A disabled British man has been chosen for astronaut training by Europe’s space agency, a world first.
John McFall, 41, joined 16 men and women selected for the European Space Agency’s (Esa) first new class of astronauts in 13 years.
His right leg was amputated after a motorcycle crash when he was 19. He became a professional athlete and represented the UK as a paralympic.
Another British woman, Rosemary Coogan, was selected as a career astronaut.
Esa said it wanted to widen the definition of what it means to have “the right stuff” to go into space.
This announcement does not mean McFall is guaranteed to go into orbit. Instead, he will be part of a feasibility programme to see what the requirements would be for that to be possible.
“It’s really important for us to involve everybody that has an excitement about space,” said Dr David Parker, Esa’s director of human and robotic space exploration.
“We’re making a first step by opening up this call to people that have certain types of physical disability, and we really hope we’ll be flying them on a mission to the International Space Station,” he told BBC News.
Esa will be working with Nasa on the feasibility study. They need to establish first that a para-astronaut’s inclusion wouldn’t compromise crew safety. It’s also possible the space vehicles in which they travel will need adaptations.
The five new “career” astronauts are guaranteed flights, assuming they come though their training.
They were chosen from more than 20,000 applicants. On the diversity theme, the number of women wanting to join the corps was up significantly on the last recruitment in 2009, and this has fed through to the final selection.

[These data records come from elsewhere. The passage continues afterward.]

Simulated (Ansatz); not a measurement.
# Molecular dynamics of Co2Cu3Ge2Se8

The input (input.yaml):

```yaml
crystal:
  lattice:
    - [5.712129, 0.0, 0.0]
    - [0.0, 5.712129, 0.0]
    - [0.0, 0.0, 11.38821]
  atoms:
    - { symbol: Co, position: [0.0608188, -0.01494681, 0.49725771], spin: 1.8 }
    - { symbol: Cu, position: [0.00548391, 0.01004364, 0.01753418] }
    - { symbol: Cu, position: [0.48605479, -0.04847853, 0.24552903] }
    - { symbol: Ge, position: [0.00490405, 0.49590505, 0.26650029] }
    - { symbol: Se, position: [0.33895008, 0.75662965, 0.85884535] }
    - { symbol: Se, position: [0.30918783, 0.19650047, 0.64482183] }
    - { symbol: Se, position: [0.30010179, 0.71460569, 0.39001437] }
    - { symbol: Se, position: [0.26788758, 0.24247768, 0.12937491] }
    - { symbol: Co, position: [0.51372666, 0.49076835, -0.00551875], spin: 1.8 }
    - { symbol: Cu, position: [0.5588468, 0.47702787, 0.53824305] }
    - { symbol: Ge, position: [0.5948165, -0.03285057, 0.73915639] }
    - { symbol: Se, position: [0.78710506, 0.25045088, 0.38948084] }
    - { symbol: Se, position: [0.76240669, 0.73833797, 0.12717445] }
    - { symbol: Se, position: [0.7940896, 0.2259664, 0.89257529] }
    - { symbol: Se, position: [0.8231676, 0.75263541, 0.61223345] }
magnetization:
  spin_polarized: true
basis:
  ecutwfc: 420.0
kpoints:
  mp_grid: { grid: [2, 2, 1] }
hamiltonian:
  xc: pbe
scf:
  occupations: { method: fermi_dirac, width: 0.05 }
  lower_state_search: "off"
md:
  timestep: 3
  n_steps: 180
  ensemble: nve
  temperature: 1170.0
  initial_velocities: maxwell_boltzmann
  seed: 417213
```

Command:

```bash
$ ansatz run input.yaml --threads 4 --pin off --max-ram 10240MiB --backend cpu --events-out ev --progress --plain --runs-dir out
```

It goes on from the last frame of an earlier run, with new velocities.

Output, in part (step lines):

The announcement means that Samantha Cristoforetti will no longer be Esa’s sole female astronaut.
“I am just over-happy that finally we have some some new colleagues,” she said. “It’s going to be a much more diverse group, and I’m certainly looking forward to not being any more the only woman astronaut in the European astronaut corps. That’s important because the current composition of our corps does not reflect where we are in society.”
The announcement of the new astronauts was made here in Paris at the Grand Palais Éphémère, where Esa member states have been meeting to set the programmes and budget of the agency over the next three to five years.